As classes delve into slavery, Black students see positives while also sometimes feeling singled out

December 3, 2021 — by Avani Kongetira
Photo by Minsui Tang
In the wake of the Black Lives Matter movement, Black students notice their peers maturing and beginning to comprehend the severity of racism.

Before the start of the Black Lives Matter movement, junior Nadine Cobourn often saw casual racism directed at African Americans. From pushing harmful stereotypes to using the N-word outright, instances of racism were not unusual around Cobourn, who grew tired of attempting to correct her peers.

“I would try so many times and nothing would work so I just completely gave up,” she said. “It was exhausting to continuously tell people to stop when no one ever listened.”

Since the BLM movement gained attention in June 2020 due to a large number of protests against racism and police brutality after the murder of George Floyd, the importance of these topics has been brought to light, particularly for younger generations. Students are also gaining exposure to these kinds of issues in the classroom.

A major part of the curriculum for the English 11 Honors and MAP courses is the “Slavery and Its Legacies” unit, which dives into the works of various Black artists such as Toni Morrison, Octavia E. Butler and Steve McQueen. It introduces heavy topics surrounding Black history, such as the N-word, Jim Crow laws and implicit racism.

The goal behind the unit is to teach students about the complexities of slavery and how they go deeper than physical enslavement, said English 11 Honors teacher Amy Keys. 

Through a variety of approaches, such as close-reading, Socratic Seminars and essay writing, Keys aims to emphasize the weight of slavery in the American experience. 

“It’s not just about the labor economy,” she said. “It’s about sense of self and that it’s lasting. People can see how the reverberations of enslavement didn’t end the moment that we elected a black president.”

Discussing race in an academic setting is especially important for Black students like Cobourn, who often have to endure the burden of their classmates’ ignorance.

“It [classroom discussions] allows me to see that others are fully comprehending and understanding why the n-word is such a serious situation, and why it’s not a joke that can be constantly spread throughout the school,” Cobourn said.

Cobourn believes that discussing these difficult topics in the classroom allows students to comprehend the history and meaning of racism, especially as some families never address this subject at home. According to Cobourn, the classroom is a safe space for people to express opinions and ask questions without being judged.

Cobourn said she is uplifted by discussions that educate herself and her peers about racism; however, being one of the few Black students in the community has often made her feel singled out.

“There are times when people have mentioned African Americans, and it feels like all eyes are on me in the classroom,” Cobourn said. “It’s kind of awkward when people discuss it, but I’ve definitely felt a lot more comfortable in class these past few years.”

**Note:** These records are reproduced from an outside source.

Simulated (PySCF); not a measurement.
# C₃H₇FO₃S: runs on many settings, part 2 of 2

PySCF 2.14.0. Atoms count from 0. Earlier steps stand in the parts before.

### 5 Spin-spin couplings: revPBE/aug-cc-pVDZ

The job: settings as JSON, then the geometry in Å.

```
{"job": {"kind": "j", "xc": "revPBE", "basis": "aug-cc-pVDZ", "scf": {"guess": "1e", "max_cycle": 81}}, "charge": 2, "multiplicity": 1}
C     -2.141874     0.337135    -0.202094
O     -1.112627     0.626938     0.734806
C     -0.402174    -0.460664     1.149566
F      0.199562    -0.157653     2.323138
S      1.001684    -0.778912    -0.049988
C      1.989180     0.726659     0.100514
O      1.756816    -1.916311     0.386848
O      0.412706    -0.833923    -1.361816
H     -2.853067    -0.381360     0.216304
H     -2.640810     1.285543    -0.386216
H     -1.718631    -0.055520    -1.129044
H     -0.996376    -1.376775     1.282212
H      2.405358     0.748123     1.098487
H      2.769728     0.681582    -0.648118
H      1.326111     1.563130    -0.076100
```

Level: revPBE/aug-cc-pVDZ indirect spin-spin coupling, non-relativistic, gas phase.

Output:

Like Cobourn, junior Taylor Wilson experienced similar discomfort in whole class discussions about race. After moving to Saratoga from New York in sixth grade, Wilson was used to a diverse learning environment. In Saratoga, however, he is the only Black student in most of his classes.

During a “Loaded Language” discussion, for which English 11 Honors students read and discussed several articles about the origin and use of the N-word, he was reluctant to speak up because it was one of the first heavy-hitting discussions he had participated in.

“It’s never easy to talk about race problems,” he said. “I’ve tried to come to [friends], but they don’t really understand, and it’s not their fault.”

Despite them being difficult conversations, Wilson said he believes that classroom discussions are the most effective way to educate students about race and racism, as opposed to advisory modules, which students tend to not take seriously.

He also noticed that maturity plays a big role in how students react to racial issues. Reflecting on the “To Kill a Mockingbird” unit in Redwood Middle School’s eighth-grade curriculum, Wilson recalled how difficult it was for him to take in, content-wise.

“My teacher would read it and just say the N-word like it was just another word, and while I didn’t do anything to stop them, I still knew it was bad,” he said. “I remember I would always hear giggles and feel people’s eyes on me. In eighth grade, people just don’t care. They’re still immature.”

One of his first experiences with blatant racism in Saratoga occurred in his sixth grade math class, when he borrowed a pencil and lead from his classmate and returned it after a few days.

“I thought it would be over but then after that, he lost the lead, and he blamed me for it. So he called me the N-word for a month straight,” Wilson said.

The classmate tried to justify his actions, wrongly assuming that Wilson could not afford his own pencil lead and had to resort to stealing because Wilson is Black. As a sixth grader, Wilson did not fully comprehend the weight of the slur, but since then he has grown to understand its severity.

“I saw it as just another word,” he said. “As I learned more about it, I realized that it wasn’t acceptable. Now, if I ever do hear it for whatever reason, I’ll shut it down.”

Recently, both Wilson and Cobourn said that the amount of racism they have faced has decreased significantly. 

After BLM, Cobourn noticed a considerable reduction in the number of non-Black people using the N-word. While she still has no firm stance on when the word can be used, she feels that it creates a sense of community for Black people.

“I do love that the African American community has reclaimed the N-word and used it as a form of brotherhood and unity,” she said. “Especially in tough times when you’re facing racism and injustice, you need that support system with you and I feel like the N-word has been helpful to establish this unity.”